February 28th, 2013

So I recently ran into the white paper:

Using Paxos to Build a Scalable, Consistent,
      and Highly Available Datastore


Generally speaking when I hear about a scalable, highly available, data store I prepare myself to see some outlandish claims. None of that happened here, but there was one thing that caught my eye.  

Something is rotten in Denmark. First, without any math or benchmarking these lines should not be 20MS apart.  Your issuing a single write to a random Cassandra node (a coordinator) which launches N parallel writes to the nodes responsible for that data. Writes in Cassandra are memory bound and network bound. You could get some additional latency on QUORUM possibly 1-5ms, but 20 is highly suspect.

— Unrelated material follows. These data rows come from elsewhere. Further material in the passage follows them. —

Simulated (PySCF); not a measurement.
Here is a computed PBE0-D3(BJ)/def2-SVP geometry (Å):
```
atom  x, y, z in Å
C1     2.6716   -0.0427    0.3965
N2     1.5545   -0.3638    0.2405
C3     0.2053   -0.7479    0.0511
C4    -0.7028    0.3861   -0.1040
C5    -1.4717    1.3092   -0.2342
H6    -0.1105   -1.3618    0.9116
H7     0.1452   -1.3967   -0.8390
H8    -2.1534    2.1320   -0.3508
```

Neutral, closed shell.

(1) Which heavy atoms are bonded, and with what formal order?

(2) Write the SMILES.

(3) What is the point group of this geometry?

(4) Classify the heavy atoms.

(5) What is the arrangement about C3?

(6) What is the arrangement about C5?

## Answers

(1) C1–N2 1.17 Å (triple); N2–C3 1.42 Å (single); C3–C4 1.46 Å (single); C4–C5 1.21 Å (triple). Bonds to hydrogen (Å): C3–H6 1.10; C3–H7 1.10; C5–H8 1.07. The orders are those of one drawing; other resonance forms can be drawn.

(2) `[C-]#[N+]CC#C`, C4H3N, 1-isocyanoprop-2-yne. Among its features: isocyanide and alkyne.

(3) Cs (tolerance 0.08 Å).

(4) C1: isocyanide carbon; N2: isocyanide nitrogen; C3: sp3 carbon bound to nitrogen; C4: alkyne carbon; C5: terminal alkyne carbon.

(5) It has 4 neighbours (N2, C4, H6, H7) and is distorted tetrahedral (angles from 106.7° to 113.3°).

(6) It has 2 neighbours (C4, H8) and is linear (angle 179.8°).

But other then a discrepency between 20ms and 2ms there is another problem, the problem that caught my eye in the first place, the lines should look like this:

The reason for this is that regardless or writing at quorum or one or all, in the end the write will happen on N nodes. At saturation the write stage would back up and the WEAK write performance would converge with the QUORUM write performance. If the two lines are not converging then the benchmark must not be fully loading Cassandra. (then what is it benchmarking) 

NoSQL should really have an an established NoSortium like TPH-C, that can run benchmarks on common hardware and verify results.